Subject: Saint Barbara.
Author: Dosso Dossi (manner of), 17th century.
Technique and Dimensions: Oil on canvas; 238 x 164. Contemporary frame of the period
Rigorous perspective, chromatic richness, classicism, and monumental setting allow us to hypothesize an attribution of our painting to the workshop of Dosso Dossi, the main artist active at the Este court in Ferrara.
The early 17th-century painter of the work in question adopts and re-elaborates some fundamental acquisitions of Dossi, primarily chromatism and landscape investigation, also providing interesting points of contact with the best experience of the 17th-century Bolognese school, whose classicism the work is imbued with.
Direct points of contact with Dossi's religious production, especially regarding the chromatic aspect and the attention paid to the sacred figure portrayed, always placed on the foreground, can be found in specular parallels with Saint Julian (Hampton Court, Royal Collection), Saint George (Los Angeles, Getty Museum), Saint Lucretia (National Gallery of Art in Washington).
For the landscape aspect, the Dossi-esque apparition of the Madonna and Child to the Confraternity of the Snow between Saints Francis and Bernardino is worth remembering.
We are in the presence of a language, that of Dossi, constantly updated with the latest news from the nerve centers of the peninsula thanks to his frequent travels (Florence, Rome and Venice), a language also nourished by the fruitful dialogue with Titian: a certain parallelism can be seen between the paganizing pose of our Saint (implicit the figurative reference to a pagan image of Sibyl or Vestal) with the slightly exposed breast and the Lucretia of the "Suicide of Lucretia" of works matured in the Venetian pictorial climate: in our painting, as imposed by the hagiographic subject in question, the dagger has been replaced by the arrows.
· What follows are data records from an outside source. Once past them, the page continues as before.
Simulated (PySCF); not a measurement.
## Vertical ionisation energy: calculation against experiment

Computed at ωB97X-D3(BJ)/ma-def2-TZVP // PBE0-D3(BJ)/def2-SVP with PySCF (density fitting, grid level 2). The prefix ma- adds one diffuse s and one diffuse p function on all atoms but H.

Some biographical elements of the Saint Martyred by beheading by her own father (the pagan Dioscorus, who had her locked in a tower - depicted behind the saint in the right part of our painting - for having consecrated herself to Christ by choosing virginity rather than marrying a rich lord also of pagan faith) suggest, in fact, the parallel with further pagan mythical figures such as the mysterious "bona dea" , celebrated in Rome by women on December 4 after being flogged and killed by her father Fauno
As for the iconographic element of the arrows, held by the Saint in her left hand, are a further hagiographic reference (the oldest sources are Greek and place her martyrdom in Asia Minor in Nicomedia, one of the capitals of the Tetrarchy; other later ones are Latin and place it in Sabina in Scandriglia, near Rieti, which proudly claims the remains venerated in the cathedral): Dioscorus, after beheading his daughter, was immediately struck by lightning from the sky and all that remained of him was ash. Precisely in memory of this fact, after the discovery of gunpowder, the Saint became the patron saint of artillerymen (as well as firefighters, miners and pyrotechnicians).
To date, the word "santabarbara" is synonymous with powder keg, the place in barracks used as a depot for war ammunition. Despite her sweet virginal appearance, Barbara is, in fact, the lady of terrible things such as fire, lightning, and arrows.
In all likelihood, the building depicted in our painting in the lower left is a barracks, wanting to seal an authoritative tradition, figuratively confirmed, elsewhere, by the presence of the cannon at the foot of the Saint: eloquent, in this regard , is the late sixteenth-century painting by Giovanni Battista Moroni "The Virgin and Child in glory and Saints Barbara and Lawrence".
Last but not least, as an attestation to the iconographic fortune enjoyed by the subject in the pictorial field (remember Cosimo Rosselli's version at the Galleria dell'Accademia in Florence or Lucas Cranach the Elder's at the Gemaeldelgalerie in Dresden), the divine Raphael includes our Saint in one of the most famous paintings in the world, the Sistine Madonna (also in Dresden), in which the Saint appears together with Saint Sixtus at the foot of the Virgin, thus destining her portrait to everlasting fame.